Just when you think you have the current social media scene figured out, a new platform, updated feature and enhanced algorithm makes you feel like you are in the dark again. Instead of searching around the social world with two hands and a flashlight, try using five W’s and an H. Find out the Who, What, Why, When and Where of each of the six significant social channels’ key audiences and How you can create content to make an impact with them. Search no more. Here’s the current social media scene.
Who: Two billion users are active on the platform each month, with Generation X and Millennials leading the way according to the Spredfast Social Media Audience Guide.
What: According to the same research, Facebook is the best platform to grow a small business and is most useful to retail, media, financial services, and healthcare industries.
Why: The audiences on Facebook go there to discover new products. In fact, 30% of retail shoppers who recently made a purchase discovered a new product on Facebook.
When: On average, the Spredfast guide says that users hang out on Facebook 35 minutes per day and Sprout Social shared that by far Wednesday is the best day to post on the platform. Specifically, businesses should make their move at 11 a.m. and 1 p.m. on hump day.
Where: More Facebook users view content on mobile devices than they do a desktop.
How: Based on Spredfast and Sprout Social research on the 5 W’s covered above, businesses can reach Facebook’s key audience base by launching new products on the site through images, videos, concise descriptions and links to buy within the same post.
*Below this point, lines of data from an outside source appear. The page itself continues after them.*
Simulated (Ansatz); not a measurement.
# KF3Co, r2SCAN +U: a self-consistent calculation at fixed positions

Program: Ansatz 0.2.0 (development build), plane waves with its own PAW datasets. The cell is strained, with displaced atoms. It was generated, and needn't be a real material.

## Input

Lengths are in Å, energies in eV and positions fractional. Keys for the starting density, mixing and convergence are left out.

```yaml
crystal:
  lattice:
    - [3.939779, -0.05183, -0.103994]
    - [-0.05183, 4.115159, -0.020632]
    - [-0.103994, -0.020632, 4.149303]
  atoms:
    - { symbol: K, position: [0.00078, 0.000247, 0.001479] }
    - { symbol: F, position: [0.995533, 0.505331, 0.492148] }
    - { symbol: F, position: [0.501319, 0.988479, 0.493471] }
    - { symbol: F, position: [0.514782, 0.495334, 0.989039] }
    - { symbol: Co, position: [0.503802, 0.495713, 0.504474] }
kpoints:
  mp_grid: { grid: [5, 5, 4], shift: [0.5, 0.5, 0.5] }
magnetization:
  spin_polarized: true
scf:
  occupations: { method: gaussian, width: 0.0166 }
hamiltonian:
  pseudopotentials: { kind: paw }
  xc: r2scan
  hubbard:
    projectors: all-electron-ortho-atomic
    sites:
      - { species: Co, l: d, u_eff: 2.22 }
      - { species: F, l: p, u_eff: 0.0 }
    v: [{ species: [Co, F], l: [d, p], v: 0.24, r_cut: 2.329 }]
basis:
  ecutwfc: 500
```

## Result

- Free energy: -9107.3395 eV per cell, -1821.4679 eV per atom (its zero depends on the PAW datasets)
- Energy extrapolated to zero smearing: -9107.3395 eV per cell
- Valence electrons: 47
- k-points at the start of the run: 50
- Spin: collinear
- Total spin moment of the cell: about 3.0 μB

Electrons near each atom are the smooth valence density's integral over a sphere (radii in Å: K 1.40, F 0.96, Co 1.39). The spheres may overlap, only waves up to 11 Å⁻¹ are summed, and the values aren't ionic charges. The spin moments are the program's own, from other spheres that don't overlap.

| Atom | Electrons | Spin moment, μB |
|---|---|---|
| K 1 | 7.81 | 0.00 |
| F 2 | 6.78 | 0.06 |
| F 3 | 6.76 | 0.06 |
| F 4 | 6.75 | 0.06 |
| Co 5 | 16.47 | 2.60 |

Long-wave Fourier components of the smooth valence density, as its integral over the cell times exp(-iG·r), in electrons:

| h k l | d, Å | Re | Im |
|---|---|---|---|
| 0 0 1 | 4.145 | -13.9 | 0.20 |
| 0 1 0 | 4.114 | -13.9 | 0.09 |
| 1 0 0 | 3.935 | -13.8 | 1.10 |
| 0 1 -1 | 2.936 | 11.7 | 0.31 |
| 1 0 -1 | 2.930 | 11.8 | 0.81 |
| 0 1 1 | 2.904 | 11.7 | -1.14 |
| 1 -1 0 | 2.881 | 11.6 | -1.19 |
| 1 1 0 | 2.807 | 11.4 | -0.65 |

Who: Of the 800 million monthly active users on the platform, ladies and teens comprise the majority of the Instagram crowd according to Spredfast’s research. Females between the ages of 18 to 29 make up the largest demographic and 53 percent of teens use the platform to learn about new products.
What: Retail, sports and automotive businesses can find their niche with Instagram.
When: According to Sprout Social, the best times to post on Instagram are Wednesday at 11 a.m. and Friday between 10 and 11 a.m.
Where: Most users view Instagram on mobile devices.
Why: This highly visual platform is the place audiences look to learn about new products, follow brands, and check in with influencers to see what they are saying, learning, doing, wearing and buying.
How: Announce new products, show influential people in your industry and community using and talking about those products. Better yet, become an influencer in your industry by sharing how your products and services make their lives better.
Who: There are 317 million active users tweeting, and the majority of them are men.
What: Best platform for sports, media, financial services and healthcare industries, but not the place for retail.
When: Businesses will have the best results by tweeting on Wednesdays and Fridays at 9 a.m. according to Sprout Social.
Where: Contrasting with its social cousins Facebook and Instagram, Twitter faithful tend to check the site on desktop devices more than they do on mobile screens.
Why: Audiences head to the platform to get scores, news, reviews, deals and ideas.
How: Post coupons and news about your business and link to your website. When they have more time, they may switch to your Instagram and Facebook feeds to buy your products
Who: LinkedIn is the place to reach other businesses, business owners and professionals. The largest demographic on the platform is between the ages of 25 to 34.
What: A key industry served well by this professional platform is financial services. It’s also the place for business to business marketing and not so much for retail traffic.
When: According to Sprout Social, the best times to post are Wednesdays from 9 a.m. to10 a.m. and at 12 p.m.
Where: Given its professional niche, more users check the platform at home or work, which means their use is on desktop rather than a mobile device.
Why: The audience links in to make job searches, research companies and network.
How: Connect with this platform’s users by posting open positions and sharing research on your product or service. While you are at it, link up with like-minded businesses or research your competition.
Who: This is the space to connect with the guys. Males between the ages of 35 to 44 are the largest user group. Another fun fact Spredfast found is that YouTube’s channels reach more 18-49 year olds than any cable network in the United States. YouTube is second only to Facebook in monthly active users boasting a healthy 1 billion each month.
What: Industries related to media, sports and automotive sectors are served well by this platform.
When: YouTube’s myriad channels draw in users an average of 40 minutes a day.
Where: People are tuning into watch on mobile devices more than desktop computers.
Why: Tubers hang out on the site to interact with brands and follow content creators.
How: Businesses can publish video content showing the benefits and uses of products and services to directly engage with audiences and push them to a website to convert into sales.
Who: The ladies love Snapchat.
What: Retail, media, and sports sectors should snap away with this platform’s audiences.
When: The ladies (and others) open the app 25 times each day.
Where: Snapchat only lives on mobile devices.
Why: Snappers use the platform for its privacy - they control how long and who sees their posts - and of course for the pretty filters and lenses.
How: Use filters for your business and create quick and fun content that is lighthearted and hip. If you want more tips, follow Snoop Dog and Spencer Pratt, they seem to have it all figured out and have the largest following.
Need more help with the current social media scene? Need a strategy or ideas for posts? Give Poole Communications a call. We can help. 800-900-3635.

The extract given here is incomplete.